Thursday Mar 9 2023 10:29
4 min
March 3rd, 2022: Senator Shelby asked Fed chair Jay Powell: “Volcker put the economy in a recession to get inflation under control. Are you prepared to do what it takes to get inflation under control?" Powell replied: "I hope history will record that the answer to your question is yes."
This was the exchange that made the biggest impression on me a year ago. Shelby gave Powell the rope to say he’d burn the economy in order to get inflation under control without actually saying it – the direct question itself only asked whether Powell would, more Draghi-like, ‘do whatever it takes’. Is it coming true? The Fed soon thereafter embarked on an unprecedented pace of hikes, raising interest rates by a cumulative 450bps in the following 12 months. But there is no recession – at least officially – so far. Will there be? Powell and his colleagues may be starting to panic a bit that inflation is not going away and the economy – the labour market in particular – is holding up too strong. Some think this the soft-landing playbook – but without inflation coming down there is no ‘landing’ per se, only an economy running below potential and prices that keep on rising.
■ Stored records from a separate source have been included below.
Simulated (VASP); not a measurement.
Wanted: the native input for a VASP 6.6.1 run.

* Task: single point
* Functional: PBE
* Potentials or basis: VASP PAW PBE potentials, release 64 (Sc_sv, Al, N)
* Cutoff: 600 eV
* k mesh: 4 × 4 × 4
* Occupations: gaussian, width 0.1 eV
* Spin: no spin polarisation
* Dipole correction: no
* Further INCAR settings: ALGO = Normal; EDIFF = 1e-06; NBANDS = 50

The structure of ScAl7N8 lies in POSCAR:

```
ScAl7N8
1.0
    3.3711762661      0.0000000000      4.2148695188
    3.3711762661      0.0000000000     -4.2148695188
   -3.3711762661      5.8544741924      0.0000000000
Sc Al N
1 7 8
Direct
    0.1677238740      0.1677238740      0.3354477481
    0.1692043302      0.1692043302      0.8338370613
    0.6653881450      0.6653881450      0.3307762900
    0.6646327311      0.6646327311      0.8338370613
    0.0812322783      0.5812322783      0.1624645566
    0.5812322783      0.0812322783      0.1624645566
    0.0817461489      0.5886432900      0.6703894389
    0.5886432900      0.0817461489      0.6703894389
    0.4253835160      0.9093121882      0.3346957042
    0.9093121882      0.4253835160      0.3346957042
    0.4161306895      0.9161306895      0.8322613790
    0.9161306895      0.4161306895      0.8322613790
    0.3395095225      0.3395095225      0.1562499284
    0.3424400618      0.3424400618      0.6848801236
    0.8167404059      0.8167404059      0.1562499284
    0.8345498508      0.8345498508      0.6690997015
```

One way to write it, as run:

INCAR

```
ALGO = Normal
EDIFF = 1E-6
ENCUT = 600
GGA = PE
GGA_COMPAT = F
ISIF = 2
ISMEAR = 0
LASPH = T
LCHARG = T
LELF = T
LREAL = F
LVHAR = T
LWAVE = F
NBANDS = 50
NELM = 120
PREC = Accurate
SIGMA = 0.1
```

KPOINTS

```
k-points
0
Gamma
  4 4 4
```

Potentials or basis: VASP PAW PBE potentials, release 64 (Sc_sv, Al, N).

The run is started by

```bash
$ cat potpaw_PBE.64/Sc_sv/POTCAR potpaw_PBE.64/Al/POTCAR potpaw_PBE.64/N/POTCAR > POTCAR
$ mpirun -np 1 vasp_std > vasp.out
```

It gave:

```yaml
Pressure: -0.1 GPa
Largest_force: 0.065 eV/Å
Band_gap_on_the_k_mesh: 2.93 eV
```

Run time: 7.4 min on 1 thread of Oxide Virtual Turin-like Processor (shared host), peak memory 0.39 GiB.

We’ve heard a lot from Jay Powell – higher for longer, though yesterday he strenuously made the point that the Fed is data-dependent: “We’re not on a pre-set course”. We’ve had plenty of solid eco data – stronger-than-expected private payrolls numbers from ADP yesterday being the latest to cement the view the US economy is holding up ok in the face of rate hikes – so far. And we keep seeing inflation coming in hotter than we’d like. And yet stocks are holding up ok – the FTSE is marking time around 7,900, close enough to its recent all-time high to suggest there is no grave concern about the global economy; the DAX holds just a little way off its best since Jan 2022; in the US the S&P 500 is still over 10% above its lows. The UK and US is basically flat this week, while German is up solidly. Investors are starting to buy into ‘higher for longer’ – but the data could still see a shift that takes the pressure off the Fed. The question is when – the rate hikes will catch up soon enough and the reacceleration in hiking will seal the deal. Before that, stocks should come under some serious pressure once more – once the idea of a pivot is not just off the table for tomorrow and the next day, but off the table the next year or three.
The problem for the Fed is this: they looked at a batch of data and saw disinflation and ignored what was going on around them. Sticking with 25bps this month would risk further loosening of financial conditions, which will only make the job to tame inflation harder. Unless there is a stinker of a jobs report tomorrow, the Fed will either need to go with 50bps or do 25bps and stress a much higher terminal rate. And this comes back to the central dilemma – once a structural inflationary dynamic is let loose, the only way to rein it back in is to crash the economy, Volcker style.
Stocks are lower this morning in Europe, with the FTSE 100 down around 0.5%, led by declines for basic resources stocks amid some weaker China inflation data and downwards revisions to Japanese GDP overnight. There were milder declines for Paris and Frankfurt at the open. The strong bid we saw for the US dollar in the wake of Tuesday’s hawkish statement has eased and the DXY is flat a little way above 105. The US 10yr Treasury yield holds 4%, with the 2yr at 5%. Wall Street was mixed yesterday with the Dow down a tad and the S&P 500 up a touch and the Nasdaq more confidently up 0.4%.
Japan’s Q4 GDP revised down from annualised +0.6% to +0.1%.China inflation was lower than expected with headline CPI at 1.0% vs 1.9% expected while PPI remains in negative territory at -1.4% vs -0.8% prior.
In the US, ADP’s private payrolls rose by 242,000 in Feb versus the estimate for 205,000 and up from 119,000 in January. Wage growth eased somewhat which should be good for the Fed except it’s still running at +7.2% for those remaining in their jobs and at +14.3% for those switching. The Fed’s Beige Book reported that "Overall economic activity increased slightly in early 2023" but "amid heightened uncertainty, contacts did not expect economic conditions to improve much in the months ahead". Challenger jobs cuts and weekly unemployment claims are today’s amuse bouche to tomorrow’s nonfarm payrolls.
Sterling has recovered a little from its multi-month lows. GBPUSD touching 1.1860 having hit 1.180, its weakest since November. Chiefly a bit of giveback from the dollar’s post-Powell rally.